Univariate descriptive statistics

A histogram of ACH₅₀ in the data set is shown in Figure 3, which indicates an approximately lognormal distribution. Thus, the sample geometric mean⁴⁷ often reflects a more meaningful measure of the central tendency compared to the arithmetic mean due to the exponential decay of the distribution. The geometric mean of ACH₅₀ for all buildings in the data set was found to be 2.5, which is smaller than the arithmetic means of 2.86. Similarly, the geometric means of ACH₅₀ for the buildings in different provinces and territories are also reported below.

Figure 3.

Air leakage rate (ACH₅₀) frequency.

Categorizing the mean air leakage by province, as shown in Figure 4, reveals that Yukon Territory, Prince Edward Island and Manitoba have the lowest air leakage rates based on ACH₅₀, while Ontario and British Columbia were shown to have a higher air leakage rate. This may be influenced by climate, construction technique and workmanship.

Figure 4.

The bar graph with error bars to indicate the variability of data for ACH₅₀ in different provinces and territories.
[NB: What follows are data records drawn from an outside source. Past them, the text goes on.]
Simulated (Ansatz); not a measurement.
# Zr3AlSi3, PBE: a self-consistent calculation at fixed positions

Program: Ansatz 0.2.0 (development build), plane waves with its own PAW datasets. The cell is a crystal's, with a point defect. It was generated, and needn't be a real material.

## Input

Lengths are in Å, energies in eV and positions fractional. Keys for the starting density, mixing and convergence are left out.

An increase by one-storey was found to produce an average increase of 25% in ACH₅₀. These lower leakage rates among the one-storey buildings could be due to the reduced housing complexity and the number of leakage joints of single-storey buildings versus multi-storey buildings. Figure 5 shows ACH₅₀ categorized by the number of storeys. The association between the parameters was explored and explained by presenting the relationship between variables indicated by the Predictive Measure of Association (Figure 13). The Predictive Measure of Association showed that the number of storeys has a high correlation with the province and the year of building. Figure 6 shows the average storeys ACH₅₀ categorized by province (location) and the year of the building, respectively, which shows the same average ACH₅₀ trend.

Figure 5.

The relation between ACH₅₀ and the number of storeys.

Figure 13.

(a) The relationship between variables indicated by the Predictive Measure of Association; (b) Predictor variables comparison using unbiased predictor importance estimation

Figure 6.

The relation between storeys mean ACH50 categorized by (a) Province and (b) The year built, respectively

The new dwelling data set exhibits large variation in house volume (i.e. size), with the volume for all dwellings considered in this study ranging from 100 m³ to 3100 m³. A preliminary analysis was done by considering the average air leakage value of different volume bins (e.g. with a bin size of 100 m³). An inversely proportional relationship was observed between the sample mean of ACH₅₀ and the volume in all provinces and territories. Therefore, it was concluded that the smaller dwellings tend to have higher ACH₅₀ values compared to larger ones. This relationship is likely because the ratio of exterior surface area to volume decreases as the volume increases. Specifically, the air leakage is linearly correlated to the surface area, while the air leakage is normalized by the volume to obtain ACH₅₀.

The RSI value of the insulation used for walls, ceilings and foundation was considered in the analysis. The RSI values were not measured but were obtained based on construction drawings. An inversely proportional relationship was indicated between the ACH₅₀ and the insulation RSI values. With higher thermal insulation, the envelope experiences less thermal contraction and thereby cracks that could occur due to temperature variation would be smaller.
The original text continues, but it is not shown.